From "How Should We Think About Our Different Styles of Thinking?" by Joshua Rothman:
People with inner monologues, Kross reports, often spend “a considerable amount of time thinking about themselves, their minds gravitating toward their own experiences, emotions, desires, and needs.” This self-centeredness can spill over into our out-loud conversation. In the nineteen-eighties, the psychologist Bernard Rimé investigated what we’d now call venting—the compulsive sharing of negative thoughts with other people. Rimé found that bad experiences can inspire not only interior rumination but the urge to broadcast it. The more we share our unhappiness with others, the more we alienate them: studies of middle schoolers have shown that kids who think more about their bad experiences also vent more to their peers, and that this, in turn, leads to them “being socially excluded and rejected.” Maybe there’s another reason my dad, when asked what he was thinking, said, “Nothing.” It can pay to keep your thoughts to yourself.
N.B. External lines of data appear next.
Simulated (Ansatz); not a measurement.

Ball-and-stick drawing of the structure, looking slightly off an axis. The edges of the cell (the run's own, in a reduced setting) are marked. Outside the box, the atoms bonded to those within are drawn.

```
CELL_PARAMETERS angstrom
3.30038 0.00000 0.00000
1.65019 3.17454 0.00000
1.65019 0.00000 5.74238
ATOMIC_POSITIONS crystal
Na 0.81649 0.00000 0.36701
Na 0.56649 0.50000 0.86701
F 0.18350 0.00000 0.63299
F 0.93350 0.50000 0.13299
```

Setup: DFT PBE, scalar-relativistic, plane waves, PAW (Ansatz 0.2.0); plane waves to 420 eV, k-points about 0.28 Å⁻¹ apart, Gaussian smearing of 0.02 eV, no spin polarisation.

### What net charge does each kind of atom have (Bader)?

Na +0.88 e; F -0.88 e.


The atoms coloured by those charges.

Kross’s bottom line is that our inner voices are powerful tools that must be tamed. He ends his book with several dozen techniques for controlling our chatter. He advises trying “distanced self-talk”: by using “your name and the second-person ‘you’ to refer to yourself,” he writes, you can gain more command over your thinking. You might use your inner voice to pretend that you’re advising a friend about his problems; you might redirect your thoughts toward how universal your experiences are (It’s normal to feel this way), or contemplate how every new experience is a challenge you can overcome (I have to learn to trust my partner). The idea is to manage the voice that you use for self-management. Take advantage of the suppleness of dialogue. Don’t just rehearse the same old scripts; send some notes to the writers’ room.